This has given rise to the slightly more refined ‘hyper-personalisation’. Whereas classical personalisation merely expresses that some amount of tailoring is being done: the use of algorithms, machine learning, and other advanced forms of analysing data is considered the next level.
Below, we’ve had a look at eight companies that excel in anticipating and meeting the needs of their customers to illustrate hyper-personalisation and give a sense of the scope of possibilities.
Keeping people engaged is Netflix's number one priority, and so its ability to show users intriguing content they might otherwise miss is key to its ongoing success. To do this, the company's personalised recommendations system draws from many sources. One is customer ratings, which feeds into an algorithm to determine what content is shown and to who.
Netflix also incorporates what is internally called the 'implicit signal' into the algorithm: how the users interact with a show or movie: how long they watch it, whether they rewind, fast forward or stop watching and, if so, at what point. It also includes data on time, location and on which device users watch its content. This does not merely change what gets recommended: it informs the streaming service's original programming, as was the case with House of Cards and The Crown.
While it is common among fashion brands to use cookies to tailor repeat visits, the German fashion retailer Zalando takes things a step further by connecting the dots for the consumer. Upon repeat visits to the website, customers are given the option ‘to pick up where you left off’, allowing them to start fresh with the website or resume previously abandoned items.
As a major e-commerce company, Zalando has consistently invested in its personalisation algorithms, like the opening of the Dublin Tech Hub in 2015. They have innovated in the space as well: its Algorithmic Fashion Companion, or AFC, utilises machine learning (another term that gets thrown around lots — it’s somewhat similar to the way the Met Office predicts weather) to suggest completed outfits for individual shoppers.
Amazon is famous for its seamless shopping experience and the many ways in which it provides this service.
It might be helpful then to talk about two specific ways it does this: collaborative filtering and predictive analytics. Amazon’s rating and feedback systems connect with one another (‘collaborate’) to push high-quality, popular items to shoppers that may have been previously unaware of them. Shopping behaviour – even offsite – is used to drive recommendations at every point of the shopping journey, from the homepage to the product page – with the ‘frequently bought together’ tag – to recommend the most relevant items and encourage cross-selling.
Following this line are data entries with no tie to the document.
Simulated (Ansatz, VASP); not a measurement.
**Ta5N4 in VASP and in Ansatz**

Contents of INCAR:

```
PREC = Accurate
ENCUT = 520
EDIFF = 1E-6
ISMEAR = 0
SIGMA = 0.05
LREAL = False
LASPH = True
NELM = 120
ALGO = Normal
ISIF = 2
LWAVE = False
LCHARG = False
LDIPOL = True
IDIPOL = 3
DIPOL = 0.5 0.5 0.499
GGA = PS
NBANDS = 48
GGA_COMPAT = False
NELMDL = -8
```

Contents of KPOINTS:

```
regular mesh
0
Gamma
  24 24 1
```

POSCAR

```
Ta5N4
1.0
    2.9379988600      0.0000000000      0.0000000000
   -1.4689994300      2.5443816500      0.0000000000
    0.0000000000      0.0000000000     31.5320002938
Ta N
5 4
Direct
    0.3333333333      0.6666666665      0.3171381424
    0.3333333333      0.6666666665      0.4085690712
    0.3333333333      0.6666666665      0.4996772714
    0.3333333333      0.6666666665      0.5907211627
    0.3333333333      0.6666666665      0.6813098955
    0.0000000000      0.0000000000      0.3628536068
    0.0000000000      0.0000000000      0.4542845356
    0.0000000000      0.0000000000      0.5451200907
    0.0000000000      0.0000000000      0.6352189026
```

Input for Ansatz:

It is common among businesses whose selling point is self-improvement (e.g. fitness, learning a language) to provide regular feedback to users to help motivate (indeed, not just self-improvement: Kindle and 'Books', Apple's native ebook app, feature reading goals).
Almost by definition, this feedback needs to be personalised. The Ukrainian writing assistant Grammarly uses the opportunity to provide something more useful to its customers. The company collects data throughout a customer’s usage of the app. This provides a chart and statistics of success as well as progress and compares users (positively) with one another: 'You were more productive than 80% of Grammarly users', for example. There are also suggestions for improvement.
“Marketers in this new digital-first age need to be data-driven, but without forsaking the human and emotional elements of their marketing,” said Bloomreach Chief Strategy Officer, Brain Walker. “Our Customer Data Platform has done a tremendous job of bringing those all-important, real-time insights in a marketer-accessible format to them so they can perfect the customer experience, ensure it is relevant and timely, and not have to stress about crunch numbers.”